Polly Stenham directs Mae West's 1927 play The Drag |
“The Drag is so outwardly what it is,” says Tom, “but she rewrote it as The Pleasure Man, making it heterosexual – she censored it herself.”
Censorship was a big issue before the Sexual Offences Act was passed. “Before 1967, your play was unlikely to go on if it was overtly homosexual,” says Tom. “The 1965 John Osborne play, A Patriot For Me, was played at the Royal Court, but the Lord Chamberlain banned it, so they set up a private club upstairs so that people could see it. This made a mockery of the whole system, and led to the unwinding of censorship in theatre. Before, people such as Tennessee Williams and Terence Rattigan were writing in metaphor. Out of necessity comes great art, and then they found they could be more explicit.
“It’s a chicken and egg effect – to what extent is theatre reflecting change, or propagating it? Culture helps to push shifts, like Osborne’s play. The floodgates opened, so more could follow. As rights advance, different issues come to the fore. After the legalisation of gay marriage, domestic plays become key, for instance.”
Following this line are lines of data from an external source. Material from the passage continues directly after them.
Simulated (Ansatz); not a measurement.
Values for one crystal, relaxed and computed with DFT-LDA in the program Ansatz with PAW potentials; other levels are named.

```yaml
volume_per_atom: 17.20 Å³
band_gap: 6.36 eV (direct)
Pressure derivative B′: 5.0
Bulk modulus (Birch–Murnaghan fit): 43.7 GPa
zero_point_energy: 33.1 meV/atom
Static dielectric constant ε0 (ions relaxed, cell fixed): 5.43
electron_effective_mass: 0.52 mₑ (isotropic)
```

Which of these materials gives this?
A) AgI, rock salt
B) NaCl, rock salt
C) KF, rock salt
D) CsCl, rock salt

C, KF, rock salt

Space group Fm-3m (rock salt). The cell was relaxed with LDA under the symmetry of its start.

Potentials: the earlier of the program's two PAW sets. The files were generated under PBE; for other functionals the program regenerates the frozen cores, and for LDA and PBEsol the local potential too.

Many people see the AIDS crisis as a turning point for queer representation on stage, too. Tom says: “You forget how huge it was until you see or read Angels in America again – half or a third of your friends would have been wiped out. From devastation, something will change as a result.”
Tom explains his goals for the season: “The exercise of bringing together five plays in five decades plus is a fraught one; everyone has a favourite play specific to them. We want the season to inspire people to talk to us post-show about other plays personal to them, to reinvigorate the conversation. Theatre is best when you feel individually connected to the play but also part of a wider collective.”
So what does the future of LGBT+ theatre hold? “I think the B, and even more so the T – which wasn’t even part of the acronym for a while. The trans experience is now more at the forefront of the political movement, and is galvanised. But there are risks, if you see something like the Caitlyn Jenner reality show, that you only see the unique experience of a conservative white millionaire. We need to interrogate this and make work about that. The National’s festival for youth theatre and schools, Connections, had a play called Pronoun, performed by 30 or 40 youth theatre companies. It was about a trans male aged 16, and had input from the charity Gendered Intelligence. It was a first step into that.
“There is still amazing work being made. Each generation has a state-of-the-nation play for the LGBT+ community. We don’t know what the next will be – will it be about integration, or the plurality of experience? We don’t want everything to go mainstream; we need places like The Glory and the Royal Vauxhall Tavern, to keep that vibrant ecology we have in the theatre, and keep the dialogue, but we also need to ensure representation both onstage and backstage at the National.”
Intersectionality is essential, too. “The 1967 Act was a long act, but it was only partial, between two men. So legislation was always misogynistic – lesbian sex was never illegal,” says Tom. “It was important to ensure that as much of the experience was captured, so Neaptide explores a lesbian experience, and Wig Out! and The Drag look at gender. Wig Out! is also mostly a black cast. It is easy to tell the white male experience of homosexuality, but equality is much more expansive than that. It’s a short little acronym – but huge.”